What is a Master Naturalist?
“What is a Master Naturalist anyway?” Well, the answer may depend on which one you talk to.
They’re all volunteers, but their interests range widely. Some really enjoy cleaning up area hiking trails, while others have fun looking for tiny critters in local creeks. Some like identifying and mapping native plants and wildlife in state parks. Others derive satisfaction from coaxing wildflowers to bloom in a meadow or cultivating native and other plants useful to early Ozark inhabitants. However, they all love learning more about nature, while doing what they can to keep the natural state natural. And every fall they start hunting for more like-minded individuals.
The newly formed chapter of Foothills of Arkansas Master Naturalists (FAMN) recently opened applications for a new class of volunteers for 2017, according to chapter president Tom Nowlin. The chapter invites residents who are interested from Heber Springs, Conway, Clinton and surrounding areas to apply.
The course for “Naturalists in Training” begins January 28 and concludes with graduation May 6. The application form and class schedule are available on this web page: http://wordpress.arkansasmasternaturalists.org/how-do-i-join/. (Scroll down to “FAMN.”)
“New members have a lot of fun learning about everything from rocks to plants and animals found in the Ozarks,” says Nowlin. Experts teach classes in ecoregions, geology, astronomy, mammals, Interpretation, entomology, herpetology, ornithology and botany. Lessons also include practical skills like stream monitoring and trail maintenance. Students receive their own guidebooks in many fields.
“But there are no exams,” Nowlin reassures. “We learn by listening, observing and doing. We also schedule special advanced training classes in various topics for all members throughout the year.”
FAMN members also organize purely recreational activities, such as hiking trips on area nature trails and float trips on the Buffalo River and other streams in the area, he added.
Ongoing projects will include monthly stream water monitoring on local streams. Stream team members evaluate local creeks by testing water chemistry and collecting and counting bugs and other critters in different creeks, including Archey Fork and the Little Red Rivers in Van Buren County.
“We will host a variety of volunteer opportunities,” Nowlin says, “and many of our members will work on more than one team.”

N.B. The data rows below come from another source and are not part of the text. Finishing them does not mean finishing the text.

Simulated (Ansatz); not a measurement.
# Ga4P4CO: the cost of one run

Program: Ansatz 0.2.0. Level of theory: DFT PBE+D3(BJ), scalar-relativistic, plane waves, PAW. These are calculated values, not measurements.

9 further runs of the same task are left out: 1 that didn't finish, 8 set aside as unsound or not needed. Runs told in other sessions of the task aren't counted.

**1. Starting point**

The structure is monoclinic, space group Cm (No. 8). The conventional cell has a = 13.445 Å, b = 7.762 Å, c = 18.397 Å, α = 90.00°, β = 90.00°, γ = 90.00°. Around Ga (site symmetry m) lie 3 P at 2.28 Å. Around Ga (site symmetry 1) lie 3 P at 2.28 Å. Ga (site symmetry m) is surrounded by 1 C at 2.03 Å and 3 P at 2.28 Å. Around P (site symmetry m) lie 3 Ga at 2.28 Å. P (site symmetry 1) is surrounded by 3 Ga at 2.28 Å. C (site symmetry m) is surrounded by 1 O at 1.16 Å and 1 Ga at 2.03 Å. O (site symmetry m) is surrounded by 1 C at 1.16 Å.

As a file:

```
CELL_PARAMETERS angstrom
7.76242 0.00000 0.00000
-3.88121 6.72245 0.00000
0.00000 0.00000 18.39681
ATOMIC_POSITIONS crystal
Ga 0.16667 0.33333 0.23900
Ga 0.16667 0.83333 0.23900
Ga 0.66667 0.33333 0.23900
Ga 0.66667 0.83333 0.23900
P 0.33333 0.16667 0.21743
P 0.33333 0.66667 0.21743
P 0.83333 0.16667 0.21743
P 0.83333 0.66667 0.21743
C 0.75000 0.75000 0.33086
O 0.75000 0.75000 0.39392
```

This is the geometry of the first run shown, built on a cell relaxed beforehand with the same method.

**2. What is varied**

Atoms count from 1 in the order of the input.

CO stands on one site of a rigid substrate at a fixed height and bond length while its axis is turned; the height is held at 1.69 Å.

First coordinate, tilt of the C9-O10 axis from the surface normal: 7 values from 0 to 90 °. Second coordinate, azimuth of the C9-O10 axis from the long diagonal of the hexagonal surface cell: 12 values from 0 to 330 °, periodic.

New members’ classes begin January 28, with orientation at the Faulkner County Library in Conway. Other classes will be held at the Fairfield Bay Education Center and Fairfield Bay Marina, the Van Buren County Library, Clinton City Park, the University Central Arkansas, Conway, Petit Jean State Park, Arkansas Game and Fish Commission, Mayflower and Woolly Hollow State Park to name a few. The class is limited to 30 applicants, so Nowlin urges interested persons to apply soon.